With a couple days to kill in the studio and some ace session men on hand, Paul McCartney ripped off a bushelful of songs consisting mostly of classics from the first wave of American rock and roll. The resulting album (CHOBA B CCCP or Back In The U.S.S.R.) was released only in the Soviet Union in 1988 before finally getting a worldwide release three years later. Although the arrangements sometimes betrayed the tossed-off, hurried nature of the sessions, McCartney’s affinity for and ease with this material makes it an invigorating listen, reminding anyone who might have forgotten how great a rock and roller this guy is.

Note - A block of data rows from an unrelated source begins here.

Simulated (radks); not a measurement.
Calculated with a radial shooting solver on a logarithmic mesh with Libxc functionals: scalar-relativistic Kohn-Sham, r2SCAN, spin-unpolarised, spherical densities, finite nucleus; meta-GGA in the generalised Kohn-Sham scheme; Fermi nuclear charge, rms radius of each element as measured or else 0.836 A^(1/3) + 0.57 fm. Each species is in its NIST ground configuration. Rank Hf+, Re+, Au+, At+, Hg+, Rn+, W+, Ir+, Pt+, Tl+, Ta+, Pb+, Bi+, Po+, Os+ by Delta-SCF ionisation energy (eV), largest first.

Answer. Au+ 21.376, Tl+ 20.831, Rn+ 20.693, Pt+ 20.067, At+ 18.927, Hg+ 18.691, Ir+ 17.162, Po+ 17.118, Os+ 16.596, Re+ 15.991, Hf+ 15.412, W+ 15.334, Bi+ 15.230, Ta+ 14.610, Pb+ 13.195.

14. “Don’t Get Around Much Anymore”- A rock arrangement of this standard might have worked with just a tad more lightness to highlight the deft nature of Duke Ellington’s melody. But the band sort of bludgeons it, even if the instrumental break is well-done.
13. “Ain’t That A Shame”- Cheap Trick had a pretty good go at this song by not playing it too close to the vest. The respect that McCartney shows to the original smothers it a bit and makes it come off as more imitation than inspiration.
12. “Midnight Special”- Maybe too light a touch is employed here by McCartney and the band, with the arrangement by Paul not quite capturing the darkness in the song that makes that ever-loving light so important in the first place. Nice guitar work on this one by Mick Green though to recommend it.
11. “Lucille”- The groove is a touch mathematical here, especially when you compare it to Little Richard’s raucous original. McCartney has fun with the vocal though, inspired by one of his true idols, and there’s no denying that this is a bona fide classic that’s hard to botch as long as you bring the energy.
10. “That’s All Right, Mama”- You have to hand it to McCartney on one account: He certainly didn’t back away from the behemoth songs of the genre. His take on this track that Elvis immortalized hews a bit more country and western, with the exception of the robust guitar break. Doesn’t threaten the original by any stretch, but a fine turn nonetheless.
9. “Kansas City”- McCartney knows his way around this song, as it was included way back in the day on Beatles For Sale. His voice sounds remarkably spry considering the quarter-century between recordings, doesn’t it? But, then again, it sounds pretty spry today even further down the road. Pretty good heft delivered by the band on this one.
8. “I’m Gonna Be A Wheel Someday”- McCartney is, for sure, a “real gone cat” throughout this collection. On this, one of three Fats Domino-penned songs on the album, he and his buddies bust it up pretty good and vigorously sink their teeth into a tale of romantic revenge.
7. “Twenty Flight Rock”- This one holds a special place in Macca’s heart, as it was his knowledge of the song’s lyrics and changes that allegedly impressed John Lennon back in the day when the pair first met. Mick Gallagher gets a nice showcase on piano, as the band, taking the Eddy Cochran classic at a lope instead of a sprint, keeps their footing very well.
6. “I’m In Love Again”- Anybody’s who’s ever heard “Lady Madonna” should know that McCartney can do Fats Domino better than anyone save Fats himself. He slips into this rambler with no sweat at all, as Gallagher nails the piano triplets to anchor the music.
5. “Lawdy, Miss Clawdy- Man, does Paul sing this one wonderfully, touching every bit of the playfulness and bluesiness in the lyrics with ease. The fuzz of the guitar doesn’t quite square with the swing of the arrangement, in my humble view, but that’s nitpicking. The positives far outweigh that little nick.
4. “Crackin’ Up”- This is the most obscure song on the album, and it benefits from that, sounding alive and fresh rather than encased in glass. McCartney gets a lead guitar showcase and makes the most of it, while seeming to enjoy the quirkiness of the lyrics.
3. “Just Because”- The quartet nails the rockabilly vibe of this one, an antiquated song that Elvis also made famous. Great interplay among the musicians, while Paul’s bass and vocals bring a lot of charm to the proceedings. Certainly one of the most fun recordings on an album where “fun” was the operative word.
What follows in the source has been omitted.